Paper Number
ML10 My Program
Session
AI and ML in Rheology
Title
A general machine learning framework for accurate detection of cluster formation: A case study of polymer crystallization from molecular dynamics simulations with supervised and unsupervised approaches
Presentation Date and Time
October 22, 2025 (Wednesday) 2:30
Track / Room
Track 6 / Sweeney Ballroom C
Authors
- Tourani, Elyar (University of Tennessee, Chemical and Biomolecular Engineering)
- Edwards, Brian J. (University of Tennessee, Chemical and Biomolecular Engineering)
- Khomami, Bamin (University of Tennessee, Chemical and Biomolecular Engineering)
Author and Affiliation Lines
Elyar Tourani, Brian J. Edwards and Bamin Khomami
Chemical and Biomolecular Engineering, University of Tennessee, Knoxville, TN 37996
Speaker / Presenter
Tourani, Elyar
Keywords
theoretical methods; computational methods; artificial intelligence; machine learning; polymer melts
Text of Abstract
In this study, we present an integrated machine learning workflow for the detection and quantification of structural transformations, such as crystallization, in polymeric systems using molecular dynamics simulation data. We construct a high-dimensional feature vector for each atom, combining thermodynamic-like variables (local entropy and enthalpy), geometric descriptors, and invariant bond orientational order parameters, and apply dimensionality reduction techniques (PCA, UMAP, and VAE) to project this space into low-dimensional embeddings, exposing latent structural fingerprints.
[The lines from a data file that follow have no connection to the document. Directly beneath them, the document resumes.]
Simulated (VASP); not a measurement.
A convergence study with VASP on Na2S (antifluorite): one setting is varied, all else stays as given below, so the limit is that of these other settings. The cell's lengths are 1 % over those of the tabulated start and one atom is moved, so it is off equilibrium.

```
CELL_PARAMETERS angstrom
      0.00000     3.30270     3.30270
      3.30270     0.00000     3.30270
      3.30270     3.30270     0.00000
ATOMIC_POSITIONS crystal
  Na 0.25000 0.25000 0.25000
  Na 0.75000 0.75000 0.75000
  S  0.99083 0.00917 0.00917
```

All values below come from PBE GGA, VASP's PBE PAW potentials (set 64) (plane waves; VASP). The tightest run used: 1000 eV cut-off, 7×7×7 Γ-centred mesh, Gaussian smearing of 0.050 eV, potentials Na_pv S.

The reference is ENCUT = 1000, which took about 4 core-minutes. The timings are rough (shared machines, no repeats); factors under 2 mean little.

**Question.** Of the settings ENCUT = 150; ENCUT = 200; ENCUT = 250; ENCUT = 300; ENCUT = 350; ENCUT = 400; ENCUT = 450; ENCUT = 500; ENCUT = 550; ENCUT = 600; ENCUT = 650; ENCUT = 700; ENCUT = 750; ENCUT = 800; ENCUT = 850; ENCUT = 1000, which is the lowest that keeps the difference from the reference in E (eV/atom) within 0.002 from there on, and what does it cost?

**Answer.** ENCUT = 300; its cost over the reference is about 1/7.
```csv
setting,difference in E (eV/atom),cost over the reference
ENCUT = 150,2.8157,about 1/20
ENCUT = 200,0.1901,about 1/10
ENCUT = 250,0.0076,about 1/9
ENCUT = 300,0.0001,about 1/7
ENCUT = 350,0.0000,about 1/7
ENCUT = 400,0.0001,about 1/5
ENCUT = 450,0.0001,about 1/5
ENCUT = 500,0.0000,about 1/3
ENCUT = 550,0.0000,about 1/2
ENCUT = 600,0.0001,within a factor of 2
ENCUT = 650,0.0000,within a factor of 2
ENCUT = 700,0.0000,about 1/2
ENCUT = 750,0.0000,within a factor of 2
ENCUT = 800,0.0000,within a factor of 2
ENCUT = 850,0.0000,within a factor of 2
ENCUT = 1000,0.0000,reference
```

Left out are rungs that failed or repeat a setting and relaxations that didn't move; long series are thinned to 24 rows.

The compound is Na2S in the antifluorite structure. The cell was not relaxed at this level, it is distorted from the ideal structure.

Unsupervised clustering methods (KMeans, GMM, and HDBSCAN) are then used to label atoms as crystalline or amorphous, with UMAP and subsequent HDBSCAN yielding the highest cluster quality metrics. To validate and interpret these clusters, we train supervised binary classifiers (logistic regression, random forest, and gradient boosting) on the same feature set and demonstrate that the clustering-derived label is markedly more predictable than any individual physical threshold. Feature importance analyzes reveal that q6, local entropy, and p2 contribute most strongly to classification performance.
We use these insights to define a composite crystallinity parameter, C, by fitting a logistic model to the top three descriptors. The resulting C distribution is robustly bimodal in all simulation time steps, providing a sensitive, generalizable indicator of crystalline versus amorphous environments. Crucially, C can be calibrated using just one or a few representative snapshots and then efficiently computed throughout the trajectory to track the crystallinity evolution. We further show that the time-dependent growth rate extracted from C closely matches the values reported in the literature for the kinetics of polymer crystallization.